By Eliana Raszewski
BUENOS AIRES (Reuters) – The government of Argentina’s libertarian President Javier Milei said on Monday a threat by oil-rich province Chubut to cut off gas and oil supplies amounted to “extortion” amid a brewing fight over tax disbursements to the Patagonian region.
The conflict started late last week when the central government held back the transfer of some 13.5 billion pesos (about $16 million) to Chubut, the country’s second-largest oil region and third-largest for gas, citing debt the region owed to the Argentine state.
Chubut Governor Ignacio Torres, part of the main conservative bloc that has backed Milei, responded that the province would cut energy supply if the funds were not disbursed, a position supported by other governors in southern Argentina.

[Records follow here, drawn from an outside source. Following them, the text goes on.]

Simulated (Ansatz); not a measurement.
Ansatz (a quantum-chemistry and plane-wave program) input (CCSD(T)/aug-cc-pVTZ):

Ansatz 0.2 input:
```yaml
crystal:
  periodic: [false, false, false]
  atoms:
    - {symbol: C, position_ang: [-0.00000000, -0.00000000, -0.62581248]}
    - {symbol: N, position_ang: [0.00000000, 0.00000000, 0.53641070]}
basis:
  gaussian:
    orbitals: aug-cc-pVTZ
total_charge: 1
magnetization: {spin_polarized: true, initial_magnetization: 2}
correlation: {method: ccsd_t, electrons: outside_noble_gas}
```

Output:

“Threatening to cut off fuel is a matter of extortion, not of the national government but the Argentine people themselves,” presidential spokesman Manuel Adorni said at a press conference.
“The State is transferring everything according to the law … What happened was that the relevant discount was made. There is nothing we have done outside of the law.”
Torres, however, stuck by his threat.
“What will surely happen this Wednesday is that production will be interrupted, not only in Chubut but in all the fields in the country, because it is clear that if they can beat us, they are going after everyone,” Torres said.
Milei, trying to turn around a deep fiscal deficit, a dearth of reserves and rampant inflation, has repeatedly said “there is no money” and looked to tightly squeezed state funding, including that to provincial governments.
Marcelo Rucci, general secretary of the Private Oil and Gas Union of Rio Negro, Neuquen and La Pampa, the main energy union, said the conflict must be resolved politically and added that it was not the time for halting production or supply.
Milei has said Chubut contractually must pay back its debts and that it would constitute a crime if the province failed to comply with its energy supply commitments.